The game is, at heart, a card battle game that is very similar to the numerous other examples of the genre that are already all over the App Store. As usual, the game is split into two main components — a single-player “Quest” section that consists entirely of repeatedly tapping a button until energy runs out, and an asynchronous battle section in which players can compete against one another in order to try and assemble various multi-part treasures. As usual, the player vs player component is completely automatic and is nothing more than a numbers game — whoever has cards with higher values on them will inevitably win. There is no skill or strategy involved whatsoever.
The player gains experience points as they progress through the single-player quest mode, and this increases various statistics including their maximum energy and number of player vs player battles they can compete in before having to wait or pay to recharge. The player’s cards, which are mostly collected through playing the single-player quests but which may also be purchased with hard currency, may also be “enhanced” to power them up and make them more effective in combat against other players. As per usual for the genre, this requires that cards be “sacrificed” in order to provide experience points for the specific card being enhanced. When cards have reached their maximum level, they may be “ascended” into a more effective form by using an Ascension Token item, which is only available through specific parts of the single-player component.

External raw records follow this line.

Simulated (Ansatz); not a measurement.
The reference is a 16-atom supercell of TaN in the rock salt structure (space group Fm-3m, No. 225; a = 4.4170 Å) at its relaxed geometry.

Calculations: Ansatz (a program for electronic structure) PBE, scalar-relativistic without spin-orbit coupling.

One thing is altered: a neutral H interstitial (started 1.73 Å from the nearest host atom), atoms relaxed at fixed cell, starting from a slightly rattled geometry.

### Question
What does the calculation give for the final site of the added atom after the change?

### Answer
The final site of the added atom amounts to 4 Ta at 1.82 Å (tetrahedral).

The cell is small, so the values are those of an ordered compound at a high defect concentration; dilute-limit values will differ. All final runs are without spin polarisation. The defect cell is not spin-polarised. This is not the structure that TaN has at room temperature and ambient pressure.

The game monetizes through sales of its hard currency gold. This may be exchanged for powerful cards, energy-restoring items or converted to soft currency silver, which is required for enhancing cards and purchasing certain items. In player vs player battles, the winner also gets to steal some of the loser’s silver, but there are two “safelock” items purchasable with soft currency that prevent a certain amount from being stolen — though the game takes a “cut” of the silver for this privilege. Hard currency may also be used to purchase special items that allow the player to speak in the global chat function — they are otherwise limited to sending just five messages.
The game features its own proprietary network, and players can choose their own custom username when they first start playing. It’s also possible to connect the game to Facebook, but this is so a player’s account can be synchronized between different devices rather than for any particular features unique to the social network. Players who do not have a Facebook account and wish to transfer their game progress between devices can use their email address instead; both options provide the player with an in-game bonus for handing over their information.
Pantheon the Legends suffers from all the usual flaws of the card-battle genre, though is presented better than most, with some decent (but repetitive) background music and some well-drawn, heavily-stylized graphics in a super-deformed style somewhat reminiscent of the Japanese “chibi” aesthetic. However, presentation doesn’t hide the fact that the game is heavy on the data access, extremely slow to navigate and rather unpolished — you can see individual interface elements loading one at a time on screen when switching menus, even when the two menus have a lot of elements in common. The text has also been rather badly translated to English, and stylistically it doesn’t seem to know whether it wants to tell a serious story about Greek gods or continually break the “fourth wall” by addressing the player and making self-referential jokes about how all they’re doing is repeatedly tapping the Quest button.
On the whole, Pantheon the Legends adds very little to the rather stagnant card battle genre, and very little to mobile gaming as a whole. It’s yet another predictable example of a copycat game attempting to capture the same success as the similarly-awful Rage of Bahamut, and thus it’s one to skip past.
Boring, slow and mindless; business as usual for the stagnant card-battle genre.